Looking down from Arch Rock

OK, while the moon was full, it was a cloudy night so my expectations for a moon-bathed hike were low. But then the clouds parted just enough and all was well.

The plan was to start in the Bear Valley Visitor Center parking lot at Point Reyes around 6 p.m. and hike straight out to Arch Rock and back, an eight-plus-mile roundtrip over a fairly easy trail. No big climbs or dips and the path is a wide fire road nearly the entire way. That would bring our sizeable group to the oceanfront rock just around sunset for a terrific view of the sun dipping into the horizon. That didn’t happen as the clouds obscured the horizon and the sunset itself wasn’t visible, but it didn’t matter. It’s still a great vista point on the edge of Arch Rock. To the north and the south, the rugged cliffs of the rest of Point Reyes are visible along with the usual seaside expanse.

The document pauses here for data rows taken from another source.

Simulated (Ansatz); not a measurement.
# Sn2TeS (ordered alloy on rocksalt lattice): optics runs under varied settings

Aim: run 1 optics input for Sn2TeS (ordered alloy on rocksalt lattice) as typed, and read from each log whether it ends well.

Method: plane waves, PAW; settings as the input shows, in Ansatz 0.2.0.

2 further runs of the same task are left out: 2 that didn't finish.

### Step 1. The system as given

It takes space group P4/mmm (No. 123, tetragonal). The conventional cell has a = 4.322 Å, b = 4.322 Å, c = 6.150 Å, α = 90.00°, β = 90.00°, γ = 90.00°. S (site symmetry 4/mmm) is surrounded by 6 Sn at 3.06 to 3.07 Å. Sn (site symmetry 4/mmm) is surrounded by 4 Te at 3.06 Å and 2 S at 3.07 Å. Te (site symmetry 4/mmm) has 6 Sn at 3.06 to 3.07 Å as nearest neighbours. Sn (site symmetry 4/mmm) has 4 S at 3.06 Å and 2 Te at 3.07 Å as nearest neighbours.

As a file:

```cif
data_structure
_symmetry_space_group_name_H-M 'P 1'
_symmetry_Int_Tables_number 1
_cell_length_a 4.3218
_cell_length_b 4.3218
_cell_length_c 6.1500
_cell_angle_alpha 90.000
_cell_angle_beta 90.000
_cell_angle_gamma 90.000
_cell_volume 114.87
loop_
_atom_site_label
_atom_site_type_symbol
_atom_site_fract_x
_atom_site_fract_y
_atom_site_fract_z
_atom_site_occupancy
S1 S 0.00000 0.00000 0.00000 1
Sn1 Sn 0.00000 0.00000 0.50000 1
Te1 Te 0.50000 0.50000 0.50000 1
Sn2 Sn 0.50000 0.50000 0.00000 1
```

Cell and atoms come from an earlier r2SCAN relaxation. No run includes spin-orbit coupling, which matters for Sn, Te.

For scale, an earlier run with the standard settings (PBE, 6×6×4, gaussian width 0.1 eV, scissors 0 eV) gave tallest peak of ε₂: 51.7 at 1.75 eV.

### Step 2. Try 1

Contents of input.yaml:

At Arch Rock, there’s a small trail that winds down to the shoreline itself, but it’s not a good idea to head down there when the tide is in. Once down there though, you can go underneath the arch of the rock and have a bit of solitude in a very private speck of sand. Worth doing if you don’t mind a little scrambling over rocks to get there.

Unlike many parks that close their gates at sundown or soon after, the gate to the (free) Bear Valley parking area is open until midnight making it ideal for late-afternoon or evening hikes. The trail itself is shaded much of the way by Douglas firs and oak trees making it cool – or creepy – when darkness sets in. Despite the tree cover and the clouds, it was possible to do nearly the entire hike without the use of flashlights or head lamps, relying solely on glimpses of moonlight from between the clouds and the natural ability of our eyes to adjust to the darkness.

This is probably one of the most popular trails in all of Point Reyes, and on my daytime visits, there can often be literally crowds of people, making it not the most pleasant hike. So if you’ve had that experience, consider going against traffic and making it a night hike, especially on one of the evenings near a full moon. The view will be even better from the overlook spot of the rock, and you’ll likely have the trail to yourself.

(P.S. And speaking of impressive outdoors outings, congrats to Janet Cain of Sonoma, who finished 10th (!) in her age division in this morning’s Boston Marathon. I met Janet and her husband at the SF airport the other day and was cheering for her today to do well in my hometown race.)